06/12/2013 Blog

The human rights world grieves for Mandela, must now bear his torch

Photo courtesy of the public domain
Photo courtesy of the public domain

Just days before International Human Rights Day, the human rights world has lost one of its most treasured heroes.

I think it is fair to say that very few souls embody the spirit of the Universal Declaration of Human Rights as wholly as Nelson Mandela did over the course of his career as an advocate for the rights; not only for his own nation, but for all of mankind.

In the struggle to end Apartheid — perhaps the most systematic form of discrimination known to man — in South Africa, Mandela and his colleagues paved the way for a new, free, and democratic nation.  They also set the tone for a whole continent — and perhaps the entire world — at a time when it was in dire need of guidance and inspiration.

South Africa’s constitution is one of the most progressive in the world in terms of human rights protections, enshrining most, if not all, of the tenets of the ICCPR and the ICESCR. Indeed, it has been said that Mandela was ahead of his time on some human rights issues, and insisted, in spite even of some of his own people’s opposition, to include in it a ban on the death penalty and rights for people of all sexual orientations.

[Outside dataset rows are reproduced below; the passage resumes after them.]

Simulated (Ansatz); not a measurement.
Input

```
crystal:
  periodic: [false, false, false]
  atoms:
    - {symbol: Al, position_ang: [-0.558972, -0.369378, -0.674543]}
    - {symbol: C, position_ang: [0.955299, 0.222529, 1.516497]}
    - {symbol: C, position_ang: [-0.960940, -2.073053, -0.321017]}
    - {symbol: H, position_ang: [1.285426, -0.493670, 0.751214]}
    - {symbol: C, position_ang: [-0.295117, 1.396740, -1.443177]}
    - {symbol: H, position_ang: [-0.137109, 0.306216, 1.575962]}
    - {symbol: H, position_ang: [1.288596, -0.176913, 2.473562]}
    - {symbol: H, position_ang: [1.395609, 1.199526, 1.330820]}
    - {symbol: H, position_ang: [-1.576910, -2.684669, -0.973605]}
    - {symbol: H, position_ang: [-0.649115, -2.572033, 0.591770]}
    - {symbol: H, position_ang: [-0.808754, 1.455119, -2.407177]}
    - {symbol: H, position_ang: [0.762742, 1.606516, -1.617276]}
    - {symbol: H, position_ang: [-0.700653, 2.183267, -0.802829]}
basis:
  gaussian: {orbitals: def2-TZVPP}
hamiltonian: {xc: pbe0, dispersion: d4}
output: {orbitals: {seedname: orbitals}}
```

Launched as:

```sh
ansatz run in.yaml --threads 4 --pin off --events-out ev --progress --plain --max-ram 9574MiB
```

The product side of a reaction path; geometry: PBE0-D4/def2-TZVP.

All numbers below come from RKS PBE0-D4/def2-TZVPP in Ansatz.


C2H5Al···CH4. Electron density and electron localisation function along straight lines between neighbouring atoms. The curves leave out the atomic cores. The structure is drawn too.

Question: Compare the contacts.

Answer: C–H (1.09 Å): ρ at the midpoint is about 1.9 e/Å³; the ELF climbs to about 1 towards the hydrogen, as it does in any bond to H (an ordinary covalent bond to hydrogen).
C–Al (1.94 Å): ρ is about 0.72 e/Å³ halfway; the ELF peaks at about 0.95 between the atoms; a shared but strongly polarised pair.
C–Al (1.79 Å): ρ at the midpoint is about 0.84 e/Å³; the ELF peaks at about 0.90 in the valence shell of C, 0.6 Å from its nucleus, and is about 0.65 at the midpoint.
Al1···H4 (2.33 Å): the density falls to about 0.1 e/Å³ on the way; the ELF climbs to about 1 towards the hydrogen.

As an activist, he and his movement harnessed and in turn echoed international human rights concerns, and as president and beyond, he became a voice for human rights globally.

May Nelson Rolihlahla Mandela, a Madiba not only to his countrymen but to our movement, rest in peace, and may the rest of us pick up where he left off and carry his mantle onward, so that his legacy will live and flourish well beyond this gloomy night.